Advantages and Disadvantages

Both SSDs and hard drives do the same job: They boot your system, and store your applications and personal files. But each type of storage has its own unique feature set. How do they differ, and why would you want to get one over the other?

Price: SSDs are more expensive than hard drives in terms of dollar per gigabyte. A 1TB internal 2.5-inch hard drive costs between $40 and $60, but as of this writing, the very cheapest SSDs of the same capacity and form factor start at around $125. That translates into 4 to 6 cents per gigabyte for the hard drive versus 13 cents per gigabyte for the SSD. Since hard drives use older, more established technology, they will remain less expensive for the near future. Though the price gap is closing between hard drives and the very lowest-end SSDs, those extra bucks for the SSD may push your system price over budget.

Maximum and Common Capacity:Although consumer SSD units top out at 4TB, those are still uncommon and expensive. You’re more likely to find 500GB to 1TB units as primary drives in systems. While 500GB is considered a “base” hard drive capacity in 2019, pricing concerns can push that down to 128GB or 250GB for lower-priced SSD-based systems. Users with big media collections or who work in content creation will require even more, with 1TB to 4TB drives common in high-end systems. Basically, the more storage capacity, the more stuff you can keep on your PC. Cloud-based (Internet) storage may be good for housing files you plan to share among your smartphonetablet, and PC, but local storage is less expensive, and you have to buy it only once, not subscribe to it.

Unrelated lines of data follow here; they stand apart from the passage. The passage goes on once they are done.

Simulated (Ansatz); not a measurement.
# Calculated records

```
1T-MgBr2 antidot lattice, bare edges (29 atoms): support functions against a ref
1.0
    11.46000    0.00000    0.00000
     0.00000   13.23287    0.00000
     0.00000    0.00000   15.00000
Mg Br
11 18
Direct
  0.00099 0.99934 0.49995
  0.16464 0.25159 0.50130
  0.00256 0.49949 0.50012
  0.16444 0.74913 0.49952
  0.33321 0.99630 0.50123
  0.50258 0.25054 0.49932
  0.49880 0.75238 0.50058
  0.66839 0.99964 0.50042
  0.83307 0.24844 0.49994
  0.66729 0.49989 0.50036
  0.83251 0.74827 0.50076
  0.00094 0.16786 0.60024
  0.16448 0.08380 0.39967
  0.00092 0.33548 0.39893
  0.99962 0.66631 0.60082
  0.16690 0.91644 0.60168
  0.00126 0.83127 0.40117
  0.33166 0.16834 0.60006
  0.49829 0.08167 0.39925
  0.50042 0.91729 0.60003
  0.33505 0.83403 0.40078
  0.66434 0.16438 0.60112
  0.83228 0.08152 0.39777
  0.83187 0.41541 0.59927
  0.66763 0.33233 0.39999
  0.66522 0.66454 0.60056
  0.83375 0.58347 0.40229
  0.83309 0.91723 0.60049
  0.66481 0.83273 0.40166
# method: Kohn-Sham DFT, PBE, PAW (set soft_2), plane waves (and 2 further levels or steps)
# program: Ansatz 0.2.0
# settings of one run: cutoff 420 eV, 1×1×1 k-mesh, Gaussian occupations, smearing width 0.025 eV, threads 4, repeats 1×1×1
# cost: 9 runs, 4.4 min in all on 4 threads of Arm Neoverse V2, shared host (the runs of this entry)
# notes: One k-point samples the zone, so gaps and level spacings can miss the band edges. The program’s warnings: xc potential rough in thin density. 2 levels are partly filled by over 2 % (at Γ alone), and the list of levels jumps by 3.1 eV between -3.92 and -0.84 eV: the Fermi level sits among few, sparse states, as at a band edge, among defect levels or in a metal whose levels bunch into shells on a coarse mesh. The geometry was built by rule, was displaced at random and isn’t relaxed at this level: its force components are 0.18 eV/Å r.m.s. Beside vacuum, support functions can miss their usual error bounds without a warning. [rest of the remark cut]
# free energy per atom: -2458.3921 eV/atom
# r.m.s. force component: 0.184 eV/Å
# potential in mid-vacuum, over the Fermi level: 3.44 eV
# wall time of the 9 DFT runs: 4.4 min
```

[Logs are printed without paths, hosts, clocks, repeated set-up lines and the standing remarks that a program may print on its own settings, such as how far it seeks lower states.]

Speed: This is where SSDs shine. An SSD-equipped PC will boot in less than a minute, and often in just seconds. A hard drive requires time to speed up to operating specs, and it will continue to be slower than an SSD during normal use. A PC or Mac with an SSD boots faster, launches and runs apps faster, and transfers files faster. Whether you’re using your computer for fun, school, or business, the extra speed may be the difference between finishing on time and failing.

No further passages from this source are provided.